Anyone traveling east to west on Kingston’s Broadway may notice two murals hanging on either side of a freight rail overpass.
There’s a definite desire to support the arts, and this is a very public way to do it," says Raleigh Green, the organizer for Kingston's Art Bridge project. "It takes an eyesore and turns it into an attractive artistic inflection point.”
This is the second year of the Art Bridge and it’s gaining in popularity, with a steady trickle of artists moving upstate for cheaper space to live and work. A panel of four local artists serve as judges and whittle 130 entries down to two winners, which will hang on either side of the railway.
This round the murals offer up a panoramic view of the Ashokan reservoir on east Broadway and the four lighthouses of the mid-Hudson on west Broadway.
(Jenna Flanagan)
Once the final pieces are chosen, they’re customized for the outdoor display.
“Those pieces are then photographed in a super high resolution," says Green, "and then blown up as you see them now to be 90 feet long by nine feet high on a digital mesh and then installed.”

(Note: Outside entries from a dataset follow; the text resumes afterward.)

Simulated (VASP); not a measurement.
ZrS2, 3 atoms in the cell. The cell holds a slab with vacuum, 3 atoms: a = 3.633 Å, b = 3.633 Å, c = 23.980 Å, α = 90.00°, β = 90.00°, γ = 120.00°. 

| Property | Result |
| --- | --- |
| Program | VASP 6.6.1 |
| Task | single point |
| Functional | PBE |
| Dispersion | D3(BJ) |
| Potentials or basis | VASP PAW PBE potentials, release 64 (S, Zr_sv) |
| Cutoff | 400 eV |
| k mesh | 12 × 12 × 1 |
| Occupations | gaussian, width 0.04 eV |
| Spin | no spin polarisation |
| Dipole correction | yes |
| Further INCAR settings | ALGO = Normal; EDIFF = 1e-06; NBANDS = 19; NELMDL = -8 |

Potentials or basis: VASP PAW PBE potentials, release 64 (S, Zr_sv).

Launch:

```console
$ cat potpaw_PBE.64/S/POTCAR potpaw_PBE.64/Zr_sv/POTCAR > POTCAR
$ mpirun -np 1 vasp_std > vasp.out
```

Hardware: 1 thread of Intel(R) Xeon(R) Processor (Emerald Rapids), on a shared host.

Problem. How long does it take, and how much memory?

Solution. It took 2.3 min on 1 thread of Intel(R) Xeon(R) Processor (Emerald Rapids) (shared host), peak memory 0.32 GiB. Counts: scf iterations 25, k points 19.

The Art Bridge project installation hangs over the Broadway overpass from the weekend of Kingston’s St. Patrick’s Day parade through to Labor Day. Then the artwork goes through another metamorphosis. They will be carved up and made into tote bags by a women’s homeless shelter in New York City," said Green, "and auctioned off with proceeds going to the women’s homeless shelter and future Art Bridge Projects.”
(Jenna Flanagan)
Kingston’s Art Bridge project is supported by local businesses and the city.